TO LOVE IS TO LIVE is an urgent record; its pacing and lyrical pleading, the way it sows dissension between soft and hard, its surprising bursts of energy, all playing into this sense of urgency that holds apart the closing walls of its run time. The need for a solo project was birthed at the passing of David Bowie. A hero for Beth and so many others, she describes hearing the news of Bowie’s death as ‘this reminder of mortality, of our mortalities, that artists die, and also the relation to the work in connection to that, and the relation between music and death, and the message that we leave through our records.’ This urgency, then, comes as a feeling of accepting the finitude of life, but also as a means to ensure there is something meaningful left behind, to live on.  ‘I felt that it’s just a reminder that we are not infinite,’ Beth continues, ‘living is about forgetting about death all the time, so moments like that you remind yourself of that finality and that life is short. I tried to keep that feeling of urgency, and of density of living, which death brings into life, and tried to keep that alive through the creative process. It gave me energy throughout the project, weirdly, it gave me life.’
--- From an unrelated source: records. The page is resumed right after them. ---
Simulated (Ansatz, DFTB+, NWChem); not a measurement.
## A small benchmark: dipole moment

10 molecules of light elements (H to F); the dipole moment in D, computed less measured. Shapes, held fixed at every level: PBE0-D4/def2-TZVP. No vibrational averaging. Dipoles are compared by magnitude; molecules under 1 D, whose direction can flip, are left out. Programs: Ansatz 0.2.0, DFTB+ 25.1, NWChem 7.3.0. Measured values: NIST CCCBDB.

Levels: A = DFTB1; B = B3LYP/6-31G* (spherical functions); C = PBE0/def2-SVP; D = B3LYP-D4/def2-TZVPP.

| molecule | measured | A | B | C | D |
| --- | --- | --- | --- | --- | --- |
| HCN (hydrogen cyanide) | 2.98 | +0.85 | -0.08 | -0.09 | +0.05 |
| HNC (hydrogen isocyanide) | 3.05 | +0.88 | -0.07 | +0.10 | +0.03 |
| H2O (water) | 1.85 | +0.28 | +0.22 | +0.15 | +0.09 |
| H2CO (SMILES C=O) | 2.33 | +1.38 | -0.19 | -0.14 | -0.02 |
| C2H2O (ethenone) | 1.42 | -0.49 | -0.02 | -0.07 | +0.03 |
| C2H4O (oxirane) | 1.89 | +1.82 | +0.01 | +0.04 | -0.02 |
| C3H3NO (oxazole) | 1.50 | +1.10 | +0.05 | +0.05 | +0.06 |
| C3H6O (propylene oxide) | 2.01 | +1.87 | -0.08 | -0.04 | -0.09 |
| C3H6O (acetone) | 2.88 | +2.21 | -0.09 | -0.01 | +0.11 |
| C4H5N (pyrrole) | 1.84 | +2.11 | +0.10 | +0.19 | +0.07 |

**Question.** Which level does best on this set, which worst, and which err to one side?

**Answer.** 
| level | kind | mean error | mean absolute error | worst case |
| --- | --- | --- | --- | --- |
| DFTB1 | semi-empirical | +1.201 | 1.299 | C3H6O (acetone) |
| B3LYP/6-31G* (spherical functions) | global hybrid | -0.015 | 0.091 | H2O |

Despite this sense of urgency though, from conception in 2016 to its recent delivery, the depth of time and work put into the record is clear. Learning new processes pointed Beth in a new direction, insisting on a kind of patience and growth before the record could be finalised. ‘It’s important to take time to learn these things, and explore new ways of working,’ she explains, ‘and it was a change, it was wonderful, but something I had to work at. It was a big learning experience, but I’m very thankful for it.’

Working collaboratively with other established artists played a large role in this learning experience, as Beth talks fondly of her sporadic methods of working with The xx’s Romy Madley Croft. ‘I would meet [Croft] during a tour, we’d fly to Berlin and spend an afternoon with her in a hotel room and write together, or meet her and have a pint in London, and just do writing sessions with no purpose, just trying things out.’ The importance of this as a learning process is clear, as Beth goes on to describe how she and Croft would teach each other, as she learned to ‘let other people influence me, and let them in.’ These all important elements of learning, of time and collaboration, carried through to production and mixing, as Beth describes working with Atticus Ross and Flood as ‘a never-ending playful research’, going on to describe Flood as ‘a master of chaos, a genius really, of creating a climate where time and constraints of money disappear’. On working with Ross, she discusses how ‘six months of talking’ preceded any arrangements of production, underscoring not only the depth of thought and theory behind the record, but the extent to which others play such a driving role through it. ‘I am amazed now,’ she admits, ‘of the level of involvement of the people on the record, because there was always a moment where it belonged to them completely, and I wanted that.’

Shifting from the group dynamic to a solo project, one might assume some sense of change with performance, with delivering music much more self reflective and independent. For Beth, though, this was not the case. Rather, she speaks of her relationship with the stage as one grounded in spiritualism – ‘I think the stage is just where I feel very comfortable, and I feel at home,’ she tells. Returning back to the stage at the BBC Radio 6 Festival earlier this year, Beth describes the feeling as if she had never stopped. ‘I didn’t feel rusty or different; I felt very happy and in control. And also losing control, I needed that, because I’ve been sober for six and a half years, and the stage is a place where suddenly the constraints of modern or normal life just stop. You give your complete attention to something, and there’s no observer at all, there is only the state of attention.’ Continuing, she explains the spirituality of this attentive state, ‘I think that is kind of the highest form of intelligence – when you are in that state, it’s just total energy. Even if the brain is not in control anymore, it is a form of intelligence, and I really like to catch on to that state.’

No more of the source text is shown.